Modernity, Historical Philosophy, and Historicism

After a long intellectual struggle, assisted by medieval and then ancient political philosophy, Strauss came to argue that, far from offering an aspect of reality hidden from previous thought or experience, as its proponents claimed, historicism proved upon inspection to be merely a failed “corrective” of modern philosophy. But to what, then, was it an attempted corrective? Why did modernity need a corrective?

Modern philosophy, as Strauss understood it, had at its theoretical core an attempt to solve the challenge posed to science by the possibility of a Deus deceptor, a god who made the world appear to be governed by certain necessities but who did so only to deceive us. This modern attempt, which starts with the Cartesian-Hobbesian retreat into consciousness, includes the remaking, by technological science, of the world of sense perception in accordance with the laws that we prescribe to nature. As Strauss saw it, philosophy makes this retreat to an “artificial island,”[1] and becomes politically active, both in order to overcome the threat posed to it posed by the Biblical God, and to offer human beings the providential care erroneously hoped for from that God. It seeks “progressive” change, enlightenment, of all human consciousness, by means of political and technological movement toward a fully transformed, secular society that can satisfy human needs, so that, in Strauss’s phrase, with the given world replaced by the world created by modern philosophy and science, orthodox faith, “more than refuted . . . was outlived,” held to be the product of a primitive, backward consciousness.[2]

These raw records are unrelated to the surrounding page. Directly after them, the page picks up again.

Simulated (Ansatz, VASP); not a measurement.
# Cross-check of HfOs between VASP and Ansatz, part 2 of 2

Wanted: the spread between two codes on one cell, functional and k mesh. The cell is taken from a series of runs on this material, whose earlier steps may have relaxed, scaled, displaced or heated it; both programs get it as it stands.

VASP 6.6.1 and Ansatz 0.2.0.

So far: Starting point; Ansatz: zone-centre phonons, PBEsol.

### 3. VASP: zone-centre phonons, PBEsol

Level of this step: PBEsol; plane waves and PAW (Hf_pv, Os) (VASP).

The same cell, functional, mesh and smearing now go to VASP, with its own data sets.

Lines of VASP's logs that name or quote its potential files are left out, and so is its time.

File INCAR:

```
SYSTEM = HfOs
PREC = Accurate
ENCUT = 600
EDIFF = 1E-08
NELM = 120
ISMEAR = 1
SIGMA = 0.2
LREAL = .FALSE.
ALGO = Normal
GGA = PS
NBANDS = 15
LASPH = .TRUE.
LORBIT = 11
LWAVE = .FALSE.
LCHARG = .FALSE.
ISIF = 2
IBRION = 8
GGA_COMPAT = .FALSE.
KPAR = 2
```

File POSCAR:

This Enlightenment project came under attack by Jean-Jacques Rousseau, and the movements he spawned, especially in Germany: Romanticism, with its efforts to recover the lost past derided by progressive modernity, and the “Historical School” of jurisprudence that came into being out of Romanticism. But what, then, is the problem that was, according to Strauss, the basis of Rousseau’s devastating critique of his predecessors? The moderns had sought to ground the rational life by means of a transformation of society toward a wholly secular, rational one. Rousseau recovered the Socratic recognition that the requirements of society are at odds with the debunking of the sacred, especially the debunking of sacred origins; he saw a religious account of human life and of the whole in which it was lived as required for the transformation of natural, selfish man into a citizen, or for the subordination of the individual will to the general will. Forgetting or ignoring Rousseau’s other arguments—concern- ing the solitary walker and the primacy of the theoretical life of the free individual—Rousseau’s romantic and politically minded followers took up instead his communitarianism, his doctrine of the general will, and his claims concerning the “primacy of conscience or of sentiment and tradition.” Their political/moral concerns drove their selection of Rousseau’s teaching, and drove them away from modern rationalism.[3]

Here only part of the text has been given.